OutofMemoryException

Jan 12, 2011 at 5:41 PM

Attempting to read a CSV file that has a little over 8 million records and is approximately 3Gb in size. I am running Windows7 64-bit with 16Gb of memory and a bunch of disk space.

I used your code sample as follows:

using (var reader = new CsvReader("myfile.csv"))
{
    reader.ReadHeaderRecord();

    foreach (var record in reader.DataRecords)
    {
        if (reader.RecordNumber % 10000 == 0)
        {
            Console.WriteLine(reader.RecordNumber.ToString("#,###"));
        }    
    }
}

I received the following error on record 47,895 (Note: The file should be well formed as it imports correctly using the SQL Server Import and Export Wizard, which is VERY picky *lol*). I do not see any obvious problems with records in the vicinity either:

System.OutOfMemoryException was unhandled
  Message=Exception of type 'System.OutOfMemoryException' was thrown.
  Source=Kent.Boogaart.KBCsv
  StackTrace:
       at Kent.Boogaart.KBCsv.CsvParser.EnsureValueBufferCapacity(Int32 count) in c:\Repository\kbcsv\trunk\Src\Kent.Boogaart.KBCsv\CsvParser.cs:line 768
       at Kent.Boogaart.KBCsv.CsvParser.AppendToValue(Int32 startIndex, Int32 endIndex) in c:\Repository\kbcsv\trunk\Src\Kent.Boogaart.KBCsv\CsvParser.cs:line 704
       at Kent.Boogaart.KBCsv.CsvParser.CloseValuePartExcludeCurrent() in c:\Repository\kbcsv\trunk\Src\Kent.Boogaart.KBCsv\CsvParser.cs:line 451
       at Kent.Boogaart.KBCsv.CsvParser.ParseRecord() in c:\Repository\kbcsv\trunk\Src\Kent.Boogaart.KBCsv\CsvParser.cs:line 370
       at Kent.Boogaart.KBCsv.DataRecord.FromParser(HeaderRecord headerRecord, CsvParser parser) in c:\Repository\kbcsv\trunk\Src\Kent.Boogaart.KBCsv\DataRecord.cs:line 78
       at Kent.Boogaart.KBCsv.CsvReader.ReadDataRecord() in c:\Repository\kbcsv\trunk\Src\Kent.Boogaart.KBCsv\CsvReader.cs:line 631
       at Kent.Boogaart.KBCsv.CsvReader.<get_DataRecords>d__0.MoveNext() in c:\Repository\kbcsv\trunk\Src\Kent.Boogaart.KBCsv\CsvReader.cs:line 430
       at JumboConsole.Program.importVoterHistory() in D:\My Documents\Visual Studio 2010\Projects\JumboConsole\JumboConsole\Program.cs:line 133
       at JumboConsole.Program.Main(String[] args) in D:\My Documents\Visual Studio 2010\Projects\JumboConsole\JumboConsole\Program.cs:line 24
       at System.AppDomain._nExecuteAssembly(RuntimeAssembly assembly, String[] args)
       at System.AppDomain.ExecuteAssembly(String assemblyFile, Evidence assemblySecurity, String[] args)
       at Microsoft.VisualStudio.HostingProcess.HostProc.RunUsersAssembly()
       at System.Threading.ThreadHelper.ThreadStart_Context(Object state)
       at System.Threading.ExecutionContext.Run(ExecutionContext executionContext, ContextCallback callback, Object state, Boolean ignoreSyncCtx)
       at System.Threading.ExecutionContext.Run(ExecutionContext executionContext, ContextCallback callback, Object state)
       at System.Threading.ThreadHelper.ThreadStart()
  InnerException:

Jan 27, 2011 at 11:52 AM

Hello,

I do have the same problem. And in my case the number of records are much lower.
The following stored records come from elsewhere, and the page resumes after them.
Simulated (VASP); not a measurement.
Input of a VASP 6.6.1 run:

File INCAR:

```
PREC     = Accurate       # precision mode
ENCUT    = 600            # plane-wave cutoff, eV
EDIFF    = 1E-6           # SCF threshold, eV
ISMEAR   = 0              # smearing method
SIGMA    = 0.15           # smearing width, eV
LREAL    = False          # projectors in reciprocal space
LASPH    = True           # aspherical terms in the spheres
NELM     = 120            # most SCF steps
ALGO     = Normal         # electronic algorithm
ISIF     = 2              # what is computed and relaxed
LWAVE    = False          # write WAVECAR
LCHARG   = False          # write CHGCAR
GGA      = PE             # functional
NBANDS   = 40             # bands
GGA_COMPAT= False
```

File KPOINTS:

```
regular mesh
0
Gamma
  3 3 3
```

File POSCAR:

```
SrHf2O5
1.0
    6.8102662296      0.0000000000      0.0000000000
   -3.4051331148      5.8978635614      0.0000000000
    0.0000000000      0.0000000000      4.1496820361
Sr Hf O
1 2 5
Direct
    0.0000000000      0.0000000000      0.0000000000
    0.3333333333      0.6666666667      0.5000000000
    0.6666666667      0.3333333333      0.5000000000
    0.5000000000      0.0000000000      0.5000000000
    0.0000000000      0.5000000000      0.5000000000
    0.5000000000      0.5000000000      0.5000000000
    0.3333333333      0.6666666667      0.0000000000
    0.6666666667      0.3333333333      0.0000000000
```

Does anyone knows how to solve this?

Thank You,

Miguel

Coordinator
Jan 28, 2011 at 7:39 PM
Edited Jan 29, 2011 at 9:19 AM

Guys,

Thanks for reporting this. Unfortunately, I cannot reproduce it - neither on an old, crappy machine, nor on my 64 bit Windows 7 box with 8GB RAM.

Here's the test code I ran:

 

using System;
using System.Text;
using Kent.Boogaart.KBCsv;

namespace KBCsvTest
{
    class Program
    {
        static void Main(string[] args)
        {
            // comment out as necessary
            CreateBigCsvFile();
            //ReadBigCsvFile();

            Console.WriteLine();
            Console.WriteLine();
            Console.WriteLine("DONE - PRESS ANY KEY");
            Console.ReadKey();
        }

        private static void CreateBigCsvFile()
        {
            using (var writer = new CsvWriter(@"SampleData.csv"))
            {
                writer.WriteHeaderRecord("Name", "DOB", "Height", "Weight");
                var random = new Random();
                var records = 135000000;

                for (var i = 0; i < records; ++i)
                {
                    var name = GenerateName(random);
                    var dob = new DateTime(random.Next(1000, int.MaxValue));
                    var height = random.Next(100, 210);
                    var weight = random.Next(30, 300);

                    writer.WriteDataRecord(name, dob.ToShortDateString(), height.ToString(), weight.ToString());

                    if ((i % 1000) == 0)
                    {
                        Console.CursorLeft = 0;
                        Console.Write("{0:p}    ", (i + 1) / (double)records);
                    }
                }

                Console.CursorLeft = 0;
                Console.WriteLine("100%     ");
            }
        }

        private static readonly StringBuilder name = new StringBuilder();

        private static string GenerateName(Random random)
        {
            var length = random.Next(3, 20);
            name.Length = 0;
            var chars = "abcdefghijklmnopqrstuvwxyz";

            for (var i = 0; i < length; ++i)
            {
                name.Append(chars[random.Next(0, chars.Length)]);
            }

            return name.ToString();
        }

        private static void ReadBigCsvFile()
        {
            using (var reader = new CsvReader(@"SampleData.csv"))
            {
                reader.ReadHeaderRecord();

                foreach (var record in reader.DataRecords)
                {
                    if (reader.RecordNumber % 10000 == 0)
                    {
                        Console.CursorLeft = 0;
                        Console.Write("{0} records read", reader.RecordNumber);
                    }
                }
            }
        }
    }
}

Can you please confirm whether the above works for you? If so, we may need to look at the actual data you're attempting to parse. Shapper, if there's any way you could send me your CSV file, that would be very helpful.

 

Thanks,
Kent